The latest census date shows Nelson is an educated city struggling with high unemployment.
Information made public Wednesday by Statistics Canada reveals Nelson has an unemployment rate of 8.8 per cent, which is far higher than the national average of 7.7.
Women are also far more likely to be unemployed than men — 9.4 per cent of unemployed people are women, as opposed to 8.3 per cent of males surveyed in the 2016 census. Those numbers are specific to people 15 years and older in the labour force during the week of May 1 to 6, 2016.
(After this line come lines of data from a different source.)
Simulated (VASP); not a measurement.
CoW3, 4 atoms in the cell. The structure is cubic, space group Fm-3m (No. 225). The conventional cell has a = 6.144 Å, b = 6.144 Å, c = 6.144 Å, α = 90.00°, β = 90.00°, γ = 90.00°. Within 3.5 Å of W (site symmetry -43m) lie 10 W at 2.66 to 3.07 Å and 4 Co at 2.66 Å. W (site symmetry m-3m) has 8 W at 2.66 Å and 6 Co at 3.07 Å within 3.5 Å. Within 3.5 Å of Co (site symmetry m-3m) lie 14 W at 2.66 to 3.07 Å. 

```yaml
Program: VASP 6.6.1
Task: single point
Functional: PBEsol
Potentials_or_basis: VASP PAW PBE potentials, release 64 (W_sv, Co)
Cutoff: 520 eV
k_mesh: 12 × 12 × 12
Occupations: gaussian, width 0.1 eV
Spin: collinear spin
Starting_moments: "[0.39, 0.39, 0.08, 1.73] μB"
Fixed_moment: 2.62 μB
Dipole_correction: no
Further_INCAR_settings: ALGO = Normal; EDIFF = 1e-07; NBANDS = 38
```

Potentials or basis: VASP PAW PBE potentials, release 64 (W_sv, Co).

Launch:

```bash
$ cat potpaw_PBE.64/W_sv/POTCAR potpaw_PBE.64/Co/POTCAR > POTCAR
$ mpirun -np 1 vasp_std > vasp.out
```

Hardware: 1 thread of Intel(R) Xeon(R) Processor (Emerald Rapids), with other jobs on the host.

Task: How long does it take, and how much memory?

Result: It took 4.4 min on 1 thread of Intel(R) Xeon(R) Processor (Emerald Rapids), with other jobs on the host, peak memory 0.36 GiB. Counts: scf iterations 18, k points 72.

The majority of Nelson’s workforce is part time. There were 3,885 people working part of the year or in part-time status last year, as opposed to 2,190 people in full-time employment. Self-employed workers also make up 1,165 of the population, while 590 work from home.
Stats categories released Wednesday also included education, journey to work, language of work, and mobility and migration.
Of the 10,572 people living in Nelson, 21 per cent (2,310) who are 15 years or older have a high school diploma or an equivalent, which lines up exactly with the national rate.
Fifty per cent of Nelson’s residents (5,300) have also completed a post-secondary certificate, diploma or degree. That’s higher than the national average of 45 per cent.
Most Nelsonites also still use their own vehicle to get to work.
Sixty per cent (2,795) of Nelson’s total 4,645 commuters drive to their place of employment in a car, truck or van. Twenty-five per cent (1,185) of commuters walk, while 235 people use a bicycle and just 65 use public transit.
Across Canada, 73 per cent of people use their own vehicle to get to work, while only 12 per cent use public transit.
When they are at work, the dominant language spoken is unsurprisingly English. Just 35 residents speak French in the workplace.
Residents also tend to stay put when they find housing in Nelson. The census revealed 8,415 people had not moved from their residence a year prior, as opposed to the 1,745 who had changed addresses.
Those numbers are dramatically different over a five-year span, in which 5,265 people remain at the address while 4,565 changed homes.
The census also shows how many people are moving to Nelson from outside Canada. New residents included 135 people who had lived in a different country a year prior to their settling down in Nelson, while 270 had done so five years prior to the census.